‘Cali-swag’ shaped Virginia’s season, but will it let them overcome doubters?
NEW YORK -- They won the ACC regular season title. They won the ACC tournament title. They got the No. 1 seed in the East Region.
And it doesn’t matter.
Everyone is still overlooking Virginia, even President Barack Obama, who, like the overwhelming majority of people living outside the Commonwealth of Virginia, picked the Spartans. And if you ask Malcolm Brogdon, Virginia’s leading scorer, that’s not only something that the team has embraced, it’s something that he actually enjoys. Bring on the critics and the doubters. The more the merrier.
“When people doubt us, it’s fuel to the fire,” he said. “We use it as motivation to keep pushing forward and doing good things.”
There are a couple of reasons why the team that beat out Duke, North Carolina and Syracuse for a dual-ACC title gets overlooked. Their performance during the non-conference portion of their schedule wasn’t exactly dominant, and while they ran through ACC play with just a pair of blemishes -- their road trips to Durham and College Park -- the Cavs also got lucky. They only played Duke, North Carolina, Syracuse, N.C. State and Pitt once each, and the fact that all five of those teams bowed out during the first weekend of the NCAA tournament certainly hasn’t helped the league’s reputation as a powerhouse.
That’s not the way Brogdon sees it, however.
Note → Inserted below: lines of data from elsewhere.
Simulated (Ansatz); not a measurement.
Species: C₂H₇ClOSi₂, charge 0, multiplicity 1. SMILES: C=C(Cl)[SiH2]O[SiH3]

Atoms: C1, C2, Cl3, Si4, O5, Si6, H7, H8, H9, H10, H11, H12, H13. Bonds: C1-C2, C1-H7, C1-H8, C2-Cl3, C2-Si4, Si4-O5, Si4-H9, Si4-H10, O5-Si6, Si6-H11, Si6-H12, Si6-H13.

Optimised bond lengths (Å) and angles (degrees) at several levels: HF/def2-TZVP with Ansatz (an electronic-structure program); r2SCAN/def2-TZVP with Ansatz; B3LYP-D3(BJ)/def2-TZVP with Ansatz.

He believes that people are impressed with plays that make Sportscenter, the highlights. Virginia’s talented and they have much more athleticism than they’ll get credit for, but this isn’t a team that will ever be confused with the Showtime Lakers. They aren’t going to be throwing lobs in transition or finding themselves making the NBA-caliber moves in isolation. They’re a team built on offensive execution and staunch defense.
It’s not glitzy, but it sure is effective.
“We’re not a flashy team,” Brogdon said. “We’re not going for homerun plays. We’re very steady, very consistent in every play. We pride ourselves on defense, which is one big thing that people don’t admire about us. It’s not about putting points on the board it’s about stopping people.”
No one on the Virginia roster exemplifies that temperament more than freshman point guard London Perrantes, whose calm demeanor and laid-back style of play initially had teammates concerned about whether or not he would be able to find success at this level.
“I didn’t see it at all,” sophomore forward Justin Anderson said of Perrantes, a native Californian who didn’t get much high-major attention on the recruiting trail, when he first saw the freshman play over the summer. “The way he plays is so relaxed. He never gets sped up. In practice, he’s just chilling and running the play.”
Perrantes has started 32 games this season, and while his numbers are rather pedestrian -- 5.4 points, 3.8 assists, 44.0% 3PT, 1.1 turnovers -- it’s his demeanor at the point position that sets the tone for everything the ‘Hoos do. He’s the “Tony Bennett point guard”, as Anderson calls it. He doesn’t turn the ball over, he gets the team into their sets offensively and he’ll get into opposing ball-handlers as soon as they cross half court.
“I remember Akil telling him in the summer, ‘C’mon, you’ve gotta pick it up, give me something,’” Anderson said. “We used to tell him, ‘Get rid of the Cali-swag, talk, move faster,’ and he never did. He still has his same swag and I think it’s allowed him to be very successful.”
“No one tries to touch that Cali-swag anymore.”
Perrantes says that he didn’t expect to start as a freshman, but that his confidence has steadily grown as the season as progressed. “I’ve got almost a year underneath my belt right now,” he said, which is part of the reason that he hasn’t been blinded by the moment.
That shouldn’t change playing under the bright lights of Madison Square Garden, but what could change is a nation’s perception of the Cavaliers. They’ll have a chance to knock off the nation’s trendy title pick, a team with a trip of potential first round picks and a head coach that is reportedly being courted by NBA teams.
Is that what it will take for Virginia to be considered a legitimate title threat?
“I think we will prove some people wrong, if and when we win tomorrow, but I think we have to keep winning,” Brogdon said with a smile.
“I think a national championship will get people to be quiet for sure.”